We start with the value F1 because that's the Unicode numeric equivalent of enye. If, for some reason, you wanted to compose a Spanish enye using its UTF-8 bytestream representation, you could also do that:

s = chrb(&hC3) + chrb(&hB1)
s = s.defineEncoding(encodings.utf8)

Literal strings, including strings defined by quotation marks and as constants in modules, are UTF-8. Mac OS X Unicode input methods, including the Character Palette, work in the editor, and REALbasic project files are saved as UTF-8, so everything works coherently. Opening a REALbasic 4.5 project in REALbasic 5 works coherently too, because literals are converted to their UTF-8 equivalent; but if you open a REALbasic 5 project in REALbasic 4.5, your string literals can be destroyed.

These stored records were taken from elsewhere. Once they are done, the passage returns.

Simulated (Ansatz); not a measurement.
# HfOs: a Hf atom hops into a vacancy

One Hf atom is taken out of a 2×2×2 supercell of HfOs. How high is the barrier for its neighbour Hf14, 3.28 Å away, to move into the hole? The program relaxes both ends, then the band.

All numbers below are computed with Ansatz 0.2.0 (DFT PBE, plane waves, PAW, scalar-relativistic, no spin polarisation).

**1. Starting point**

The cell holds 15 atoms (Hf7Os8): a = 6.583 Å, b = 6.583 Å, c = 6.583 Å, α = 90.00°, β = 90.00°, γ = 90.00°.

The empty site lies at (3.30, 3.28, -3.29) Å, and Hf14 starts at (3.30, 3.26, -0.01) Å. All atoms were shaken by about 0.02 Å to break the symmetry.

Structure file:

Concatenated strings take on the "larger" encoding, if there is one, or UTF-8 if not. So, for example, if you concatenate an ASCII string with a MacRoman string the result is a MacRoman string, but if you concatenate a MacRoman string with a WindowsLatin1 string the result is a UTF-8 string, since neither MacRoman nor WindowsLatin1 is a superset of the other.

Text Functions

Text functions such as len(), mid(), asc() and so forth continue to work just fine, provided a string is well-formed - that is, provided it is marked as having some encoding, and provided this encoding matches its bytestream.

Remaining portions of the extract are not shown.